Credit: NASA/Sara Lowthian-Hanna Growing up outside of Philadelphia, Abigail Reigner spent most of her childhood miles away from where her family called home, and where there was little trace of her Native American tribe and culture.
Belonging to the Comanche Nation that resides in Lawton, Oklahoma, Reigner’s parents made every effort to keep her connected to her Indigenous heritage and part of a community that would later play a key role in her professional journey.
“My parents were really adamant on making sure my brother and I were still involved in the Native American traditions."
Abigail Reigner
“My parents were really adamant on making sure my brother and I were still involved in the Native American traditions,” Reigner said. “We would go down to Oklahoma often in the summertime, spending time with family and staying immersed in our culture.”
Both her parents come from a teaching background, so Reigner was surrounded by hands-on learning experiences early in life. As a school teacher, her mother would participate in local outreach events each year, talking and interacting with students. Her father, a middle school technology education teacher, taught Reigner how to use computer-aided design (CAD) and helped introduce her to the world of engineering at a young age.
These unique experiences helped spark Reigner’s curiosity for learning about science, technology, engineering, and math (STEM) and connecting with others in her community who shared these interests. Reigner says she never takes her upbringing for granted.
“I feel pretty lucky to have grown up with so many educational opportunities, and I try to use them as a way to give back to my community,” Reigner said.
After participating in various engineering and robotics classes in high school and realizing a career in STEM was the right fit for her, Reigner went on to attend the Rochester Institute of Technology in New York where she earned bachelor’s and master’s degrees in mechanical engineering.
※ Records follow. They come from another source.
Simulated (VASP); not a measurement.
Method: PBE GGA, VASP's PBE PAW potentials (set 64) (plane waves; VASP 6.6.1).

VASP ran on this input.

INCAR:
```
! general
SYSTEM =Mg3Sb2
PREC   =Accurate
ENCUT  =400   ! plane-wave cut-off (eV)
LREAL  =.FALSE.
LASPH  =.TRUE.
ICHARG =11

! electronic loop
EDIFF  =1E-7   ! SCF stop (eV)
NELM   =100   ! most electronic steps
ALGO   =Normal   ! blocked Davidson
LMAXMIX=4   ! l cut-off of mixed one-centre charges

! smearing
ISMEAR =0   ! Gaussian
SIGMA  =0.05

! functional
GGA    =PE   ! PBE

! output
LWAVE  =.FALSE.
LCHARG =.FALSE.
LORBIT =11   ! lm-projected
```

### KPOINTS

During her time there, she joined the American Indian Science and Engineering Society (AISES) where she got the unique opportunity to connect with other Indigenous students and mentors in STEM fields and gain leadership experience on projects that eventually set her up for internship opportunities at NASA.
“The opportunities I got through AISES led me to get an internship at NASA’s Jet Propulsion Laboratory during the summer of 2021, and then an eight-month co-op the following year working in the center’s materials science division,” Reigner said.
Through AISES, Reigner also met Joseph Connolly, an aerospace engineer at NASA’s Glenn Research Center in Cleveland who was looking to recruit Indigenous students for full-time positions in the agency. Upon graduating from college, Reigner joined NASA Glenn as an engineer in the summer of 2024.
Abigail Reigner (top far left) and Joseph Connolly (middle far right) pose with NASA employees while staffing a booth at an American Indian Science and Engineering Society (AISES) conference to help recruit Indigenous students to the agency. Credit: Abigail Reigner Today, Reigner works as a systems engineer supporting NASA Glenn’s efforts to test and demonstrate electrified aircraft propulsion technologies for future commercial aircraft as part of the agency’s mission to make air travel more sustainable.
One of the projects she works on is NASA’s Electrified Powertrain Flight Demonstration (EPFD), where she supports risk-reduction testing that enables the project to explore the feasibility of hybrid electric propulsion in reducing emissions and improving efficiency in future aircraft.
“It’s always good to know that you’re doing something that is furthering the benefit of humanity,” Reigner said. “Seeing that unity across NASA centers and knowing that you are a part of something that is accelerating technology for the future is very cool.”
“I really feel like the reason I am here at NASA is because of the success of not just the Native American support group here at Glenn, but also Natives across the agency.”
Abigail Reigner
The growing community of Native Americans at NASA Glenn has fostered several initiatives over the years that have helped recruit, inspire, and retain Indigenous employees.
Leveraging some of the agency’s diversity programs that provide educational STEM opportunities for underrepresented communities, the Native Americans at NASA group has encouraged more students with Indigenous backgrounds to get involved in technical projects while developing the skills needed to excel in STEM fields.
“The Native American support group at NASA has been around since the mid-to-late 1980s and was actually one of the first Native American employee resources groups at the agency,” Connolly said. “Through this, we’ve been able to connect a number of Native employees with senior leaders across NASA and establish more agencywide recruitment efforts and initiatives for Native Americans.”
These initiatives range from support through NASA’s Minority University Research and Education Project (MUREP) to help recruit more Indigenous students, to encouraging participation in hands-on learning experiences through projects such as NASA’s University Leadership Initiative (ULI) and the agency’s involvement in the First Nations Launch competition, which helps provide students with opportunities to conduct research while developing engineering and team-building skills.
The efforts of the Native American community at NASA Glenn and across the agency have been successful in not only creating a direct pipeline for Indigenous students into the NASA workforce, but also allowing them to feel seen and represented in the agency, says Connolly.
For Reigner, having this community and resource group at NASA to help guide and support her through her journey has been crucial to her success and important for the future of diversity within the agency.
“I really feel like the reason I am here at NASA is because of the success of not just the Native American support group here at Glenn, but also Natives across the agency,” Reigner said. Without their support and initiatives to recruit and retain students, I wouldn’t be here today.”